You’ve had a decent weekend. Maybe even a great weekend! No disasters, a few laughs and a bit of sun. You weren’t wildly productive but you weren’t a total couch goblin either. You caught up with good friend, did some exercise and even cooked something with a green vegetable in it.
And yet as Monday rolls around and you feel like someone’s let the air out of you. Not sad exactly, not tired. Just…flat. Like the last balloon after kid’s party. You should feel rested, reset, ready to hit the week with that fresh motivational energy we’re all apparently supposed to wake up with.
Instead you’re scrolling aimlessly, staring at to-do lists like they’re written in Latin and wondering if it’s socially acceptable to cry in the work bathroom. Again.

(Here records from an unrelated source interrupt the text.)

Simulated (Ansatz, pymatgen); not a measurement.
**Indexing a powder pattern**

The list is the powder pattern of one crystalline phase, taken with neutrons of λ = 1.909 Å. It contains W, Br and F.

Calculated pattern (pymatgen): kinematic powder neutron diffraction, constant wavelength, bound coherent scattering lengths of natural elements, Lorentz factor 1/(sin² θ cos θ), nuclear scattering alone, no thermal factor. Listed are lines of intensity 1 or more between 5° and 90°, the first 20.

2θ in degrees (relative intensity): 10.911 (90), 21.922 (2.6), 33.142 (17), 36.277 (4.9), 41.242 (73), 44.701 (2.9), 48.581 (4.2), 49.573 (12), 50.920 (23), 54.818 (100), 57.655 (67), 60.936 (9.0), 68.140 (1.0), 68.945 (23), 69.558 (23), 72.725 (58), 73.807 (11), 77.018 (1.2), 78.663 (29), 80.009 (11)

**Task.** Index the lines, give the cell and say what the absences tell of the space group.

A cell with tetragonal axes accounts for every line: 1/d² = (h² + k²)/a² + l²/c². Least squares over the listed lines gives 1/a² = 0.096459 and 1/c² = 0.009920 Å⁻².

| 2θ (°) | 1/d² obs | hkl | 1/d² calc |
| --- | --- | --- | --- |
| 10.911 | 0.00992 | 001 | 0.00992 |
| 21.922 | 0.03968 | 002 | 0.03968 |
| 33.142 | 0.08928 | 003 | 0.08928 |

It doesn’t make sense on paper. You did all the things you’re supposed to; rested, socialised and even ticked off a few “responsible adult” tasks. You didn’t drink too much, you got to bed before 2am and you only watched one true crime documentary. So where’s the pep? The post-weekend glow? The readiness to seize the week by the throat and declare your arrival to the world?
Here’s the thing – weekends are weird. They’re a pressure cooker of recovery and expectation. You’re supposed to relax and reset. Have fun and prepare. Be social and catch up on life admin. All of that crammed into two short days that start with promise and end with the creeping dread of Monday’s inevitable shadow.
Even when the weekend goes well it’s still a jolt, going from autonomy and flow back into structure and demand. Your nervous system doesn’t always make that jump cleanly. Your brain doesn’t get the memo that it’s “go time” just because the calendar flipped another day.
That flatness you feel? It’s often a sign that your emotional battery is half charged and your head’s still catching up with your body. You haven’t failed to relax, you’ve just spent the weekend being human. Navigating obligations, managing energy, dodging social fatigue, trying not to think about Monday’s emails.
Sometimes the good weekends are the most disorienting. You finally let your guard down a bit, feel something close to ease, and then, boom, it’s over. Back to full inbox and bills and being someone else’s problem solver, or problem. It’s whiplash. Soft, subtle, emotional whiplash.
You’re not broken, you’re adjusting. You’re allowed to feel a bit off even when there’s no obvious reason. You’re doing more than you think and expecting more than you realise.
That flat feeling? That’s just part of the cost of being a person trying to hold it all together with a smile and a half decent coffee.